Bottom line - real losses will start to hit financials (not just reserve accrual) - those that survive will be those that are adequately reserved - and for those that aren't, public dbet and money printing will cover it up, meaning the dollar will fall further relative to real money.
All IMHO.
housing isn't some commodity trade even though many fools tried to force that during this decade. People who avoided those retarded ARM loans do not have to sell their homes - they can just sit put and enjoy their home. Sure if they lost their job, good chance they lose it but that is true anytime
anyone who thought the new way to live was to get interest only loans and keep hopping from home to home while raking in profits is a total moron and why their life is how everyone is suppose to view the housing industry is madness
All my friends in the philly burbs are making their payments and keeping their homes.. you wouldn't even know there was a problem without the headlines blasting it all the time.

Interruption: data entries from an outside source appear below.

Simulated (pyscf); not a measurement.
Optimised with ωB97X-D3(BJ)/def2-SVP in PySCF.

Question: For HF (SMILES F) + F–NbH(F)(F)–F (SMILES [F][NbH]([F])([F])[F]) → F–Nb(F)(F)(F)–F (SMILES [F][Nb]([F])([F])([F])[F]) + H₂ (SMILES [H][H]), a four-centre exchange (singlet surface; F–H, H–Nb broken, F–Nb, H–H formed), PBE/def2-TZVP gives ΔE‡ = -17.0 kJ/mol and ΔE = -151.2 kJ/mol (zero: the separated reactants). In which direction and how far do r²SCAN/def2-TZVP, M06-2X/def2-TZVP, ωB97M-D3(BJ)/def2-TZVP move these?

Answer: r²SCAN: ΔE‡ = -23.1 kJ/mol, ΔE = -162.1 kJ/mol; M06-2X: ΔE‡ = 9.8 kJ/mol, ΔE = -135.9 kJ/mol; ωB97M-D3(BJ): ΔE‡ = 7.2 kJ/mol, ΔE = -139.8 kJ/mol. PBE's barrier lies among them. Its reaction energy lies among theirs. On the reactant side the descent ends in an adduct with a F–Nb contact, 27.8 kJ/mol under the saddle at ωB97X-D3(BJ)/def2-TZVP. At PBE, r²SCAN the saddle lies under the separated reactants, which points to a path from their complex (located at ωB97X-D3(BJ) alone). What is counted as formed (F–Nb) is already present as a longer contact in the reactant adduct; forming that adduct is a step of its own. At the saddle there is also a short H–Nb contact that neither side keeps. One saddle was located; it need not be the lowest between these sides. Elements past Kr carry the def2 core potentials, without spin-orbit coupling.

"Those that survive will be those that are adequately reserved."
As in the trillion dollars of "excess" (meaning beyond the required ratio to outstanding loans) reserves the Fed created and plopped in certain banks (could we please have a public accounting of this, at least?), on which said banks currently are paid interest to insure they keep those funds in reserve rather than loan them out.
I point this out for the benefit of those who loudly proclaim impending hyperinflation because "someday" those reserves are supposedly going to explode into actual loans and create "enormous" demand pressure on prices. The reality is that those reserves are parked in the accounts of those banks solely to keep them from being closed by the FDIC, and they will stay there until the banks fail anyway or manage to get the balls to make loans again, at which point the Fed will switch to charging interest on the reserves, which will cause the banks to send them directly and swiftly back to the Fed. Inflation may happen, but if it does it will have nothing to do with those reserves.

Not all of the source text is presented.